Well...ahem, not being a collector kind of guy and buying what I want to shoot puts a different perspective on this topic for me. I have absolutely NO interest in junk, historically significant junk, profitable junk, Sanford and Son verifiable junk or otherwise. I guess this thread wasn't started with me in mind.:barf:

P.S. Smith and Wesson Safety Hammerless revolvers are not junk! There are plenty of knockoffs that are.
 
Saturday Night Special is a anti-handgun term. As a result, they don't exist.

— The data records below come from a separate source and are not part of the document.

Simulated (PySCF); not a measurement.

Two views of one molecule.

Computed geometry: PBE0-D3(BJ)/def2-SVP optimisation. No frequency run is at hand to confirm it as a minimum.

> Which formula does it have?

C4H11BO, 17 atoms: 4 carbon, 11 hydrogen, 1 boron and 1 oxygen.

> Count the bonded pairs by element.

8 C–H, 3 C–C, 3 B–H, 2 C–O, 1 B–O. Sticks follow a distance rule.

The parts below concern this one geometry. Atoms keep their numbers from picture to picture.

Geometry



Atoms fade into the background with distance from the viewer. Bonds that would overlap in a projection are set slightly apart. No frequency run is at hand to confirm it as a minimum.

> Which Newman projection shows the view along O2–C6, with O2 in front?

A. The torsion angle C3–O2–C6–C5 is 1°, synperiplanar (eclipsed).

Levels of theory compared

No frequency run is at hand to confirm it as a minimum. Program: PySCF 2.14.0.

While it may be true, I think there are valid points about low quality or dangerous products....HOWEVER, that is more with older products and pre-GCA 1968 (then again neither a Walther PPK or that one Glock in 380 are not junk guns). It's weird because the term is so vague and poorly defined it defies categorization (is it Ring of Fire guns, cheap guns, guns that break, guns found in trace reports, poor construction, etc). However, there are guns that were made for a few shots and nothing more, the Liberator is an example. Now how people use them is entirely different. I think we all agree than ANY gun maker who was directly involved in intentionally trying to supply criminals deserve the book thrown at them coughNorincocough, but while people may have gotten them and heck even manufacturers figured that was what many might do, a lot of people bought Raven's because they were cheap, and could sit in a drawer, hopefully never needing to be fired besides a quick function check. They weren't meant to be torture test guns.

It is interesting how guns could be made and sold for 12.95. There is one sitting at my gun dealer for 88 bucks (even has a box and all)...no way I'm getting that after reading numerous comments of people who personally chucked their guns in lakes. In about six years a lot of the GCA banned guns will all be C&R, then it might be a lot easier to collect them. Lord knows filling out a PSP Handgun form for a Rohm is a PITA.